We are proud that East Anglia is buzzing with distinguished authors.
Here are a few suggestions of their books to enjoy.
In a luxury lodge on Botswana’s sunny plains four friends, once known as the Wild Girls, reunite for a birthday celebration. Arriving at the lodge a feeling of unease settles over them. There’s no sign of the promised party. There is no phone signal. They’re alone, in the wild. Phoebe Morgan’s latest book is an atmospheric thriller of secrets, lies and betrayals. Phoebe ran a "how to get published" workshop at our 2019 Festival.
Howard and Kitty have moved to Lodeshill from London; now their marriage is wordlessly falling apart. Jamie has lived in the village all his life and dreams of leaving it, while Jack, a vagrant farm-worker arrives in the village, bringing change. All four of them are struggling to find a life in the modern countryside.
At Hawthorn Time, shortlisted for the Costa Novel Award 2015 is a heartbreaking exploration of love, land and loss.

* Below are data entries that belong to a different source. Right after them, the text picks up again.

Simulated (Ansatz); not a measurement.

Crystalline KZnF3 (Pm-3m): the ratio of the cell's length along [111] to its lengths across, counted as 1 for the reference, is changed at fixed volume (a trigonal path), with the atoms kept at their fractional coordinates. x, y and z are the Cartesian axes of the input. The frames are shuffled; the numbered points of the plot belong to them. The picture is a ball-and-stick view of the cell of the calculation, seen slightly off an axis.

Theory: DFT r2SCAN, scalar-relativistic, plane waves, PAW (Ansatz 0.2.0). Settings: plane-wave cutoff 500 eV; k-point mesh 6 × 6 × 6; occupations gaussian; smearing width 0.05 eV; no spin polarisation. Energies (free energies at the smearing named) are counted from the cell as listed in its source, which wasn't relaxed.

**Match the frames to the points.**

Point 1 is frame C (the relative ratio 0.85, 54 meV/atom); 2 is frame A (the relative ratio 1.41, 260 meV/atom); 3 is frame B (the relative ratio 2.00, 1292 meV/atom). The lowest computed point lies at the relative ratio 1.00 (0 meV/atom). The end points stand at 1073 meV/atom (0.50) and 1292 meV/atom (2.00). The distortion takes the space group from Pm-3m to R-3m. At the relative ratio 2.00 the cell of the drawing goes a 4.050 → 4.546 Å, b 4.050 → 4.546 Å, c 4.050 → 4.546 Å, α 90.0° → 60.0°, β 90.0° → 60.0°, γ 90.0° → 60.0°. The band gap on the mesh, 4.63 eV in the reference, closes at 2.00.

In 1649, Jan Brunt, a Dutchman, arrives in England to work on draining the Great Level, an expanse of marsh in the fen country. Here he meets Eliza, whose love overturns his ordered vision and whose act of resistance forces him to see the world differently. Jan flees to the New World, where the spirit of avarice is raging. One spring morning a boy delivers a note that prompts him to remember the fens, and confront all that was lost there.
In At the Field's Edge: Adrian Bell And The English Countryside, Richard Hawking brings Adrian Bell’s prescient, beautifully written, and still timely observations about the ecology, economy and culture of the British countryside to a new generation of readers. Largely neglected, Bell’s voice is one we should listen to, coming from one of our greatest writers about farming and rural life. If we pause at the field’s edge with him for a moment, we get a lesson in aesthetic appreciation and about what is disappearing from the countryside.
Before handbags there were tie-on pockets where women carried pencils, thimbles or a lover's picture. Barbara Burman and Ariane Fennetaux have researched the story of this essential accessory of 18th and 19th century life in museums and private collections, letters, accounts of court cases and newspaper advertisements. Pockets were worn by duchesses and country gentry, prostitutes and washerwomen, and immortalised in a children's nursery rhyme.
Kate Keeling moves to Haverscroft House in an attempt to salvage her marriage but Haverscroft’s dark secrets will drive her to question her sanity and her husband, and fatally engulf her family unless she can stop the past repeating itself. In this modern gothic tale, S.A. Harris plays on the expectations of the role of women, the manipulation of their mental health and the risks they will take for their children. It will grip you from the start, and keep you guessing till the end!
In this biography of Eglantine Jebb, Clare Mulley, who has been a frequent speaker at our festival, tells the story of a woman who, though not particularly fond of children herself, nevertheless dedicated her life to establishing Save the Children. Eglantyne Jebb was a brilliant, charismatic, and passionate woman, who moved between drawing-rooms and war zones and was not afraid to defy the law.
Under tennis courts in the ruins of a great abbey archaeologists find the remains of St. Edmund, once venerated as England’s patron saint. Politicians, archaeologists and a reclusive monk all get involved, with St. Edmund himself looking on. Simon Edge mixes ancient and modern, poking fun at Westminster culture and religious cults in a beguiling comedy.
From Liz Trenow, best-selling author of The Last Telegram and The Silk Weaver, comes The Secrets of the Lake (May 2021) inspired by her Suffolk roots and the mysterious local legend of the Wormingford. The novel features a young woman in the 1950s, exploring how traumas of war reverberate through succeeding generations and how a community is rocked by the disappearance of a young Down’s Syndrome boy.